1
votes

I have a CloudFormation stack set up which creates an autoscaling group (ASG) along with some other items that aren't relevant.

There is an update policy on the ASG as follows:

    UpdatePolicy:
      AutoScalingReplacingUpdate:
        WillReplace: 'false'
      AutoScalingScheduledAction:
        IgnoreUnmodifiedGroupSizeProperties: 'true'
      AutoScalingRollingUpdate:
        MinInstancesInService: '0'
        MinSuccessfulInstancesPercent: '50'
        MaxBatchSize: '2'
        PauseTime: PT10M
        WaitOnResourceSignals: 'true'

As part of our release process we updating the launch configuration in CloudFormation. This triggers the ASG to update, which is desired.

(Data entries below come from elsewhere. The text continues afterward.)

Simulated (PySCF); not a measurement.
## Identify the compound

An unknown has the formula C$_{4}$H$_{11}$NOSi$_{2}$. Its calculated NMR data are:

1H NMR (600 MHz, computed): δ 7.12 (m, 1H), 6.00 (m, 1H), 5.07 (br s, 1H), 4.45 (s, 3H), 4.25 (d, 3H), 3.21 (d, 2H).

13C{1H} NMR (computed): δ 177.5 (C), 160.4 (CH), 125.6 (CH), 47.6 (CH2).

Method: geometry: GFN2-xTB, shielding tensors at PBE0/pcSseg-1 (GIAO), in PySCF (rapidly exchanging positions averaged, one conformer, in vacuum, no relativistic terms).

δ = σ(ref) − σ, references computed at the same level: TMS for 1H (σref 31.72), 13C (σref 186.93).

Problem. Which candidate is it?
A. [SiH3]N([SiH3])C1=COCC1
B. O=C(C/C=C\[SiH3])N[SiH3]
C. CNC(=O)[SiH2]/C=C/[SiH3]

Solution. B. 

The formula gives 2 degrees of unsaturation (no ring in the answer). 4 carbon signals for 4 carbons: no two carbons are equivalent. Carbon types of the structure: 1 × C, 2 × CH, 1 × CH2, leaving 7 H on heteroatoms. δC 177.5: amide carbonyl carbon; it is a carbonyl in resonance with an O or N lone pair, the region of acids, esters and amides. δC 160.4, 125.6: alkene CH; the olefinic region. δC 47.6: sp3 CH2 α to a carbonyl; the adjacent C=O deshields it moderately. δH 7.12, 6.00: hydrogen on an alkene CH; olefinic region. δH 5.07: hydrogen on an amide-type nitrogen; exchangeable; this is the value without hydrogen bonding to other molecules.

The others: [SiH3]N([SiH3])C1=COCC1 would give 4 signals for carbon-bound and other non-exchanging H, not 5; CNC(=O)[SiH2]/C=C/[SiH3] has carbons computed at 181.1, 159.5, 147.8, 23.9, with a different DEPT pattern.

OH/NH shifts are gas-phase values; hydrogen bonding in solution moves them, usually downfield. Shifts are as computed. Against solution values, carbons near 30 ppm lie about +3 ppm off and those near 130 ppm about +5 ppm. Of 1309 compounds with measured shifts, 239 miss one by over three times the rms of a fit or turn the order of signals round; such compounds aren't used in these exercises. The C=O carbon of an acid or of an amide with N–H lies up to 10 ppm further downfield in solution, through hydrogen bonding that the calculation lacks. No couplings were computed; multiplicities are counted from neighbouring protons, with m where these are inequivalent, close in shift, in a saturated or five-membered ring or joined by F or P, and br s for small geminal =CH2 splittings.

There is a life-cycle hook with a 600 second timeout value set up to prevent the EC2 instance from going InService until a few checks are done. If these checks fail I send an error signal back to ASG and send an ABANDON to the lifecycle-hook.

/opt/aws/bin/cfn-signal -e 1 --stack ${AWS::StackId} --resource MyASG --region ${AWS::Region}

INSTANCE_ID=$(curl -s http://169.254.169.254/latest/meta-data/instance-id)
ASG_NAME=$(aws ec2 --region ${AWS::Region} describe-tags --filters Name=resource-type,Values=instance Name=resource-id,Values=$(/opt/aws/bin/ec2-metadata -i | cut -d\: -f2 | tr -d '[:space:]') Name=key,Values='aws:autoscaling:groupName' | jq '.Tags[] |  .Value' -r)
HOOK_NAME=$(aws autoscaling describe-lifecycle-hooks --auto-scaling-group-name $ASG_NAME --region ${AWS::Region} |jq -r '.LifecycleHooks[0].LifecycleHookName')
aws autoscaling complete-lifecycle-action --lifecycle-hook-name $HOOK_NAME --auto-scaling-group-name $ASG_NAME --lifecycle-action-result $1 --instance-id $INSTANCE_ID --region ${AWS::Region}

This works in that the EC2 instance is canceled and terminated. The problem I'm having is that ASG in the CloudFormation stack continues to sit in UPDATE_IN_PROGRESS for an hour before it fails with a "Group did not stabilize" error and everything starts to roll back.

Since the PauseTime is set to "PT10M", I would expect it to wait at most 10 minutes and start rolling back as soon as the cfn-signal error signal is sent.

I'm unable to determine why this the stack is waiting an hour. Any ideas here?

2

2 Answers

0
votes

Considering your use case, you could remove the AutoScalingReplacingUpdate property from the ASG. As far as I know, AutoScalingReplacingUpdate and AutoScalingRollingUpdate are usually mutually exclusive. This might explain why the PT10M is not taken into account.

Also, the PauseTime is a the upper time limit for newly started instance to trigger SUCCESS signal. I would maybe give some leeway, maybe a minute or two, for the ABANDON lifecycle event to occur.

0
votes

I actually figured out my problem. The problem is that AWS apparently only considers an update a "rolling update" if the number of instances InService at the time the update starts are greater than 0 (or maybe equal to the number of desired instances).

The instances in this case were being shut down first to disconnect them from the RDS while database changes were being made. As such AWS wasn't treating this as a rolling update. It was treating it as just an update. There doesn't appear to be any way to signal a regular update has failed or a way to change the timeout time. As such it just waited an hour.

There's two possible solutions here:

  1. After doing the database maintenance, bring the instances back up before initiating the ASG update. It seems kind of silly to do that since the instances will just be shut down immediately again. Also it appears the rolling update tries multiple times and the timeout value resets each time.

  2. Have the cfinit script send do a "cancel-update-stack" on the stack. That is a rather hacky way of handling this case, but it should work.

Either way the answer is that CloudFormation wasn't doing a rolling update so the AutoScalingRollingUpdate block wasn't be used.